A federal judge on Wednesday dismissed Disney’s lawsuit against Florida Gov. Ron DeSantis, saying the company didn’t have standing to sue. Disney alleged in its suit that DeSantis retaliated against the entertainment giant after it criticized a controversial Florida law that restricted classroom discussion of gender identity and sexual orientation.
DeSantis and Disney began warring over the so-called “Don’t Say Gay” law last year, with the governor amplifying his “woke Disney” attacks while launching his now-defunct presidential campaign.
State lawmakers stripped Disney World of its special tax status, which for decades allowed the park to function essentially as its own county government. The state later reversed that ruling to avoid forcing Florida taxpayers to foot the bill for some of Disney’s services, but the company is no longer allowed to appoint members to its tax district oversight board. DeSantis now holds that power. “It completely circumvents the authority of the board to govern,” one board member told The New York Times after the change.
Lawyers for Disney argued that the ”targeted campaign of government retaliation-orchestrated at every step” by DeSantis, threatened Disney’s business and violated its constitutional rights.
Experts predicted that DeSantis’ anti-Disney stance could dash his presidential hopes
DeSantis’ antagonistic approach to Disney may have alienated voters during his campaign, as one expert predicted last year. “He has gotten all he is going to get out of this gambit with the right-wing zealots,” a retired Republican lobbyist told Reuters when DeSantis’ showdown with Disney started. “From here on out, he will just appear more petty, vindictive and foolish to everyone else.”
A Reuters/Ipsos poll from just before DeSantis launched his presidential campaign last year found that 73% of voters — including 82% of Democrats and 63% of Republicans — said they were less likely to support a candidate who backs laws designed to punish a company for its political or cultural stances.
Proving political retaliation in court is a tall order
“It’s very easy to know that DeSantis is retaliating against Disney for its political views and political activity, but that doesn’t mean it’s easy to show it legally in a case,” a law professor told The Wall Street Journal last year. DeSantis repeatedly expressed his disdain for companies like Disney, accusing them of advancing “a woke agenda,” but said his decision to strip Disney World’s control of its special tax district was only to forbid a corporation from maintaining special privileges. That argument makes it more difficult to show that DeSantis’ move was meant to punish Disney for speaking out against the “Don’t Say Gay” law, experts told Reuters.
Disney vows case ‘will not end here’
A Disney spokesperson told CNN that this case “will not end here.” Left unchallenged, this ruling “would set a dangerous precedent” and allow states to “weaponize their official powers to punish the expression of political viewpoints they disagree with,” the spokesperson said.

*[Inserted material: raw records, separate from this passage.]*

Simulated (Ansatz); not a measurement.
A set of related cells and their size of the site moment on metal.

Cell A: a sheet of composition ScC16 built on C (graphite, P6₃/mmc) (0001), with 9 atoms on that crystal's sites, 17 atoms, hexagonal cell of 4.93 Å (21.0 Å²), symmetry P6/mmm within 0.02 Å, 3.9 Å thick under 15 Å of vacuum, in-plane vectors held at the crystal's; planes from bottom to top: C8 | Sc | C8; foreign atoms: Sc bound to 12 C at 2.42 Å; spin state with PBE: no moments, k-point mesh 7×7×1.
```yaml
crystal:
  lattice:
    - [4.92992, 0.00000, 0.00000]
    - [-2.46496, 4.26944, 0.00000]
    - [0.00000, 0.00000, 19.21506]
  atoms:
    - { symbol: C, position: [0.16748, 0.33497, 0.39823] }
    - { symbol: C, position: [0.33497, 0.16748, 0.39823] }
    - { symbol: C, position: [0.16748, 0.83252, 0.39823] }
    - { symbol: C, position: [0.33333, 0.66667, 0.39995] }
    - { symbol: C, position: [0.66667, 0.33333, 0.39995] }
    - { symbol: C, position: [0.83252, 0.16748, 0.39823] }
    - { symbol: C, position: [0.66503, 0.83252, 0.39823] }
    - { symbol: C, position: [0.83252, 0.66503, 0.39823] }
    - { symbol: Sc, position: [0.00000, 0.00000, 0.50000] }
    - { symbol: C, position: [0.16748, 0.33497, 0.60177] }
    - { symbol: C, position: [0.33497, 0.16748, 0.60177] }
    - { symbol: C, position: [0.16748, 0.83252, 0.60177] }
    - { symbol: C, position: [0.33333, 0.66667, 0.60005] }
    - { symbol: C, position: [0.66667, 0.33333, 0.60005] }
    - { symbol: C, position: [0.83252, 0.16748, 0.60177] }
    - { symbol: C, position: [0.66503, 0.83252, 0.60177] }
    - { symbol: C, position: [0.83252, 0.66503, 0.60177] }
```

When Florida moved to dissolve special tax districts including Disney’s, one state legislator said the decision was specifically meant to target the entertainment behemoth. “You kick the hornet’s nest, things come up,” Rep. Randy Fine said at the time. “And I will say this: You got me on one thing — this bill does target one company. It targets The Walt Disney Company.” Fine later backtracked, saying the bill didn’t target anyone.